There is a very interesting story behind how they first met and became friends. Sometimes miracles do happen and you are going to see later in this story a miracle did happen with Daryl and Darlene.  

It is important to know that Daryl and Darlene are not a married or common law couple. They are just two good friends who have a bit in common and they spend time together. Also they live at totally separate addresses/apartments. The reason they don’t want me to use their real names is that they’re on social assistance.

Holidays should be a time we celebrate not being alone in life. However for many living in poverty holidays can be a time of lonesomeness and social isolation. This is what I wrote last year: On poverty and the challenges of the Easter weekend.

While interviewing Darlene and Daryl, they mentioned that they saw my story, We really need a 24/7 drop in centre to tackle problems of social isolation.

In this story I talked about how people living in poverty are checking themselves into the QEII Emergency, only because they need human contact that badly.

Daryl and Darlene told me that they first met on the Easter weekend 2015, and they both were about to check themselves into the QEII emergency for needing human contact.  

Well, actually they had seen each other in the QEII emerge waiting room before that Easter weekend of 2015.  It just so happened that on the night of Good Friday 2015 they arrived outside the emerge at the exact same time, just getting ready to go in and go through the registration process.

At that point they looked at each other and said to each other, “You know what, let’s go to the nearby 24-hour Tim Hortons and have coffee to get to know each other, instead of checking ourselves in here tonight.”

Then they said to me, “Well, we have had conversations before that night and gotten to know each other a little bit.”

So instead of checking themselves that night, they went for coffee and took the opportunity to get to know each other.

When they found they each had in common feeling lonely, socially isolated,  and spending times like weekends and holidays alone by themselves, that was the starting point of them hitting off the good friendship they now have with each other.

They were telling me as part of the good friendship they have with each other, spending major holidays and a lot of weekends together as friends became part of their friendship activities they do together.   

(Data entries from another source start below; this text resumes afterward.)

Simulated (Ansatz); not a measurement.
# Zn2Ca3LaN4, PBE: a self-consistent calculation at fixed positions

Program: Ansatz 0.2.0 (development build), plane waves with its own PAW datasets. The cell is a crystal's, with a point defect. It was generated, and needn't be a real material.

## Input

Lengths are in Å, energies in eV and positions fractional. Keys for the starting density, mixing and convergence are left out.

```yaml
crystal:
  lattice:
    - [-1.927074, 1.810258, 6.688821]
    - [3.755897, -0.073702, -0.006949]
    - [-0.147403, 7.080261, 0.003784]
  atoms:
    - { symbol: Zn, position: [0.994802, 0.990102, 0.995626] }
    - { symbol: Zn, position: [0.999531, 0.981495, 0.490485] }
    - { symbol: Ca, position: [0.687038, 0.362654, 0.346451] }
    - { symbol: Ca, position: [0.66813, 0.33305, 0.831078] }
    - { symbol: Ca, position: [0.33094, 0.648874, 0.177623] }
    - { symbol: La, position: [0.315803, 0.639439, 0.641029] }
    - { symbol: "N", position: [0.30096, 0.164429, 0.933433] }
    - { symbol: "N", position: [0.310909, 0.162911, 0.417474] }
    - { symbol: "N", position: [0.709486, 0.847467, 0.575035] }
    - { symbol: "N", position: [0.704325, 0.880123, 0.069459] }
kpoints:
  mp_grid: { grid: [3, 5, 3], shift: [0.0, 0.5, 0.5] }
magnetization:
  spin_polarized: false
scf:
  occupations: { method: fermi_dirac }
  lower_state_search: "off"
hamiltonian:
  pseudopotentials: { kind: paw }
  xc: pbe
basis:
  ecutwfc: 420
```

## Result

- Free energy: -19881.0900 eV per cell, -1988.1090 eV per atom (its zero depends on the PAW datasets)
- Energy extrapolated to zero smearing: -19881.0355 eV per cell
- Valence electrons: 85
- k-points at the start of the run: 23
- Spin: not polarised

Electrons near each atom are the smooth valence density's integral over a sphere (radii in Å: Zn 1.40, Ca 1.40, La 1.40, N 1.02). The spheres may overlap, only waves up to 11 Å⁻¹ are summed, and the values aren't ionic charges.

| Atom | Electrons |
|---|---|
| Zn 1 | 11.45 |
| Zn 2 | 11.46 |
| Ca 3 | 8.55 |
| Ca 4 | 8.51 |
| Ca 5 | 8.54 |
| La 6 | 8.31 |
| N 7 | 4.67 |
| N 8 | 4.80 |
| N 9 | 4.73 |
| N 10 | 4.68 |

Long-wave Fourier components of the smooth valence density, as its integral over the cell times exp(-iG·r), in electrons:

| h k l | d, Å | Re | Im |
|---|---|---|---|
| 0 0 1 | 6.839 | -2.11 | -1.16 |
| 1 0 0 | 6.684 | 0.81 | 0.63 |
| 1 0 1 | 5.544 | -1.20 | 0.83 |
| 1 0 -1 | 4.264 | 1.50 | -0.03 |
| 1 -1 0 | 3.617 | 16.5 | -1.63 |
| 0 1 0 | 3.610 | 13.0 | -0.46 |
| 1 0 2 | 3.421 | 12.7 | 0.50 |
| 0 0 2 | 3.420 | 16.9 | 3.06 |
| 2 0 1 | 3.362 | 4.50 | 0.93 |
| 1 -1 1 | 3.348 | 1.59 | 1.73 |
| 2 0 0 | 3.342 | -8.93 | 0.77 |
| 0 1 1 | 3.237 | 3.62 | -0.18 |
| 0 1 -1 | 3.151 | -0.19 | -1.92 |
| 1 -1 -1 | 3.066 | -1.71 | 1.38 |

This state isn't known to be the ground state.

“We are glad we we went to Tim’s that night instead of cheeking ourselves into emerge, because our good friendship would have never gotten off the ground otherwise,” they say.

Oh, and here is the part you readers are going to like the most:

They also said to me, “Kendall, since Easter weekend of 2015, we never checked ourselves in the QEII emerge once, and we consider that a bit of improvement in our lives.”

Kendall Worth is an award-winning anti-poverty activist who lives with disabilities and tries to make ends meet on income assistance.